A sports film is much more than a sports film. It was not even a genre in Bollywood till a few years back specially after Irrfan Khan won the National Award for Best Actor for his outstanding performance in Paan Singh Tomar.
If made well, it reaches beyond mere entertainment and sheds light on the particular sportsperson’s struggles who we know perhaps only by name and newspaper pictures on the specific sport he/she excels in.
But that is just the beginning. It underscores for the audience, the significance of determination irrespective of circumstances, focus and the real aim of being the best in the sport one has chosen to excel in.
Saina Nehwal is the only Indian badminton player to have won 24 championships among both men and women in India. But these statistics appear only at the end of the film while the film decides to close in on her long struggle to make it to the winning point.
Saina is a fictionalized account of the trials, tribulations and final success of badminton champion Saina Nehwal with Parineeti Chopra “impersonating” her on screen. For a Bollywood actress enveloped by thousands of fans and the aura of glamour around her, to strip herself of every screen role she has portrayed till now and forget she is a Bollywood star is not an easy job.
But Parineeti has done it. Which is a face-saver after the mixed response her earlier film Sandip Aur Pinky Faraar and the thumbs down to Girl on the Train released on Netflix recently.
The role Parineeti has played demanded long hours of real practice on the courts and the net. It is not possible to have a ‘double’ to play her as the real action is generously spread right through the length and breadth of the film.
The stolid support of Saina’s father (Subhrajyoti Barat) and the constant pushing by her mother Usha Rani ((Meghna Malik), a former player herself, who leaves no stone unturned to fulfil her own dreams vicariously through her younger daughter who looks at her mother and goes ahead to fight when she is only eight. She does not really understand what she is expected to do except keep on winning, winning and winning because that is what her mother wants.

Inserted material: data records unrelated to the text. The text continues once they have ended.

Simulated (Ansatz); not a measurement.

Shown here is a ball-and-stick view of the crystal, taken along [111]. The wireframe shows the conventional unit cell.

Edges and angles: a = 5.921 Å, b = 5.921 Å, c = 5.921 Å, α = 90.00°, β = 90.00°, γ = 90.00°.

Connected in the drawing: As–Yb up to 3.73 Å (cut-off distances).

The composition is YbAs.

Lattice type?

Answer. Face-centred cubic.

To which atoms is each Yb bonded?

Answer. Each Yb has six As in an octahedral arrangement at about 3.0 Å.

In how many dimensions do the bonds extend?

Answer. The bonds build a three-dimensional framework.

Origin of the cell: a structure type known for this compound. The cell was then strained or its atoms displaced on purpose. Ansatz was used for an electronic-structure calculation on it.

The wide-eyed, eight-year-old Saina (Naishaa Kaur Bhatoye) is brilliant and probably cast because she is a budding badminton player herself. But we see that Saina has magic built into her wrist enough to hold it like a weapon instead of holding it like a sport equipment as the coach in her first training camp points out with a smile.
Her smashes, serves, clears, drive and drops are a treat to watch specially when we are conscious that she is not a badminton player at all but is acting in front of the camera “pretending” to be one.
Producer-director Amol Gupte has created a tightly-knit script to focus on practice, performance, winning, losing, practice, performance and the cycle goes on almost without break except for the active participation of her family, her coaches and her badminton friends one of who, now an Arjuna Award winner, she has married recently.
But the romance is hardly touched upon because Gupta brushes it aside to focus totally on the life of Saina, her relationship with her three coaches one of who she falls out with and goes back to, bringing in her conflict with coach Gopinath which is portrayed here as Rajan performed with just the right touch of subtlety, satire and humour his role demands by Manav Kaul.
Saina’s father going from one parent to another to ask for shuttle cocks and then taking a loan from his boss to buy dozens of shuttle-cocks for Saina after a coach pokes him for borrowing shuttle cocks and cannot buy them for his daughter! This is a good touch which drives home the point that without a supportive family, you cannot make it to the top.
The same support she gets from her batchmates at the camps, all boys and their lives are concentrated on playing and making it big. But Saina is also shown to be very close to her parents though why the script decided to marginalise and side-track the elder sister’s role in Saina’s life remains a mystery.
Another small scene shows Saina raising her hand high, and the only person in the big group accepted for training at Rajan Academy when Rajan asks the group who wants to be the World champion. Rajan offers a slight smile of amusement but seems happy.
The film also points out how endorsements and high-paying brands can take a toll on a sportsperson’s performance who is likely to be tempted by the money that comes in. The accident during a match in which Saina’s ankle suffers a bad injury has signs of her career collapsing around her ears.
But this does not happen. Though Rajan refuses to take her back in his training camp, an angry Saina decides to join another camp at Bengaluru and the family shifts there where they are currently based. The movement too, has been from Haryana to Hyderabad to Bengaluru but Kashyap is determined to
Meghna Malik as Saina’s mother has given an award-worthy performance, jumping right back from her long coma and jumping for joy at every win her daughter makes. That twinkle in her eye shines more and more with every triumph of her victorious daughter. The father is effectively quiet, low-key but thrilled all the same. Ehsan Naqvi as Kashyap, determined to be beside her right through is fresh, naïve and charming.
The sound track resounds with the sounds of smashes and serves and whoops and loud sighs, underscoring that this indeed, a film that is focussed on the badminton courts. The music is good but other than the theme song which goes – I do not want to be a pigeon, I want to be the sky – is perhaps, a bit too much.
The cinematography is truly good and so is the editing which must have been a real challenge for the editor. But the film belongs truly to Parineeti Chopra and that is perhaps how Amol Gupte would have wanted it to be.
The word “struggle” especially in the sports field, has many more dimensions than our struggles in our ordinary lives. In a poor country like India where cricket is treated like the “King” and “aristocracy” is still sustained through a sport like billiards and golf, most sportsmen and women are marginalized and fall by the wayside. There have been some wonderful films like Mary Kom and Soorma.. But no Indian filmmaker has ever thought of making a film on the struggles of National-level boxer Krishna Routh who has now been reduced to a sweeper in Howrah. But the world we live in, is like this only.